The new line follows the EU's decision to exert ever-greater control on the way that tobacco, alcohol and food products can be advertised, counterbalancing the claims and sales lines of advertisers with warnings about the health implications of their products.

Details of the proposal to compel car manufacturers to own up to the carbon footprint of their vehicles will be unveiled by the end of the month, after which the politicians and car industry representatives will discuss them for the first time. As well as spelling out the environmental implications of the cars, the draft regulations are said by Der Spiegel magazine to require manufacturers to put a brake on the prose and the images used to imprint the desirability of their latest models. Any reference to sportiness will apparently be frowned on.
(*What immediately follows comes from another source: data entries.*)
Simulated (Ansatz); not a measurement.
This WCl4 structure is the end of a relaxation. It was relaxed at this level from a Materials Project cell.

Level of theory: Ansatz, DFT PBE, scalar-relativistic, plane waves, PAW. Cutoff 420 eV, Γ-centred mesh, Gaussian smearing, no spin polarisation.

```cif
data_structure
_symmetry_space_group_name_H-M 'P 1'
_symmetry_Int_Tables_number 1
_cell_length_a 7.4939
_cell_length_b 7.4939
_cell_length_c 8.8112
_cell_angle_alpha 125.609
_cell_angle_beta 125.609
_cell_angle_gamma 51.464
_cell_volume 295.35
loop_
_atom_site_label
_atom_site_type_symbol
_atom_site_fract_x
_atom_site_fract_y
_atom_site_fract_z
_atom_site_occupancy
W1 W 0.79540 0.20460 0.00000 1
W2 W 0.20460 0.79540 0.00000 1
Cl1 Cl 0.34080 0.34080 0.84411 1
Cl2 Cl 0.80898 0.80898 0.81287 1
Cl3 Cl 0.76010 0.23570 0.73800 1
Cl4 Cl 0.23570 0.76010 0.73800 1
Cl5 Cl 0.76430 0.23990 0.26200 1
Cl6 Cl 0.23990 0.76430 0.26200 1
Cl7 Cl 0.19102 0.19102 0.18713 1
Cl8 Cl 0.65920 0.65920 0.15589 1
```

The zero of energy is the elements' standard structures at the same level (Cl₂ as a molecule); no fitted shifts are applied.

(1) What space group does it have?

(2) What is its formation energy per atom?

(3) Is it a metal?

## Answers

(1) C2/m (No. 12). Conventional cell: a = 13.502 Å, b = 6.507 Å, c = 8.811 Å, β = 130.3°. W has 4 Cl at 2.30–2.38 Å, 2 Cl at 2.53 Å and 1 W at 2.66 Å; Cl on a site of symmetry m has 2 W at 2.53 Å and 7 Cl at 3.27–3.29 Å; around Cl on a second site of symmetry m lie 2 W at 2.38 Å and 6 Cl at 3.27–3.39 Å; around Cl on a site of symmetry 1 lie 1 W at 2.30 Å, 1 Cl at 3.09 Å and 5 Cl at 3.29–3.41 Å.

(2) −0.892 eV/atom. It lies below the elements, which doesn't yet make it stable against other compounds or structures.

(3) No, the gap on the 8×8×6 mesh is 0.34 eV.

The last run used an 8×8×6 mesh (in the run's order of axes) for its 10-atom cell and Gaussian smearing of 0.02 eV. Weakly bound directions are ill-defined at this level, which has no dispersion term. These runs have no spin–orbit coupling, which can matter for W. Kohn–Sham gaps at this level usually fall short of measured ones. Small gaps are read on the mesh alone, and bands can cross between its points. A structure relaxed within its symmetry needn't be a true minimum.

The target of the new rules is obviously the gas-guzzler, and as the country that produces the great majority of Europe's luxury cars – including those driven by the chauffeurs of most European Commissioners – the German industry is already up in arms about the restrictions.

As the EU sends its forces of righteousness into new terrain, the advertising men are putting up a fight. Volker Nickel, of the German Advertising Industry Association, complains of "constant new regulations and more and more government control," amounting to "a gigantic re-education programme for consumers and producers."

Magazine and newspaper publishers, which depend on car advertising for as much as 20 per cent of their revenue, are worried that the car companies, threatened with having their images of luxury and sportiness mutilated by the sort of loud warnings that adorn cigarette packets, may seek other ways to promote their products. Bernd Kundrun, the chairman of the German publishing company Gruner + Jahr, fears "dramatic consequences" for print media. Mathias Dopfner, the chief executive of the publishing giant Axel Springer, claimed the new rules would be "a major threat to free competition and journalism".

Environmentalists argue that the car industry has only itself to blame. Way back in 1999, Brussels introduced guidelines on information about the CO2 emissions and petrol consumption of cars, stating that it should be "easily legible and no less pronounced than the main part of the advertising message" and "easily understood, even when read briefly". But these were only guidelines, and the industry abused them heartily.

In a flagrant recent example highlighted by environmental campaigners, the image of a luxury car was splashed across a 23ft-long hoarding – with the consumption and emissions information about it printed in letters one-quarter of an inch high.

So now self-regulation has failed, tough rules are to follow. But they are still being thrashed out in Brussels. The president of the EU Commission, Jose Manuel Barroso, is still fighting a long duel with the car industry over CO2 emissions caps, due to be introduced in 2012, and is said to be chary about starting another war until that one is resolved. So the first guidelines may be relatively mild, but if so that will be only a tactical ploy. Implementation of tough rules will merely be delayed.

Meanwhile, the commissioners will continue to burn down the Continent's roads in their Mercedes, BMWs, Audis and Jaguars. The only exception, appropriately, is the Environmental Commissioner, Stavros Dimas – who ostentatiously putters about in a Japanese hybrid.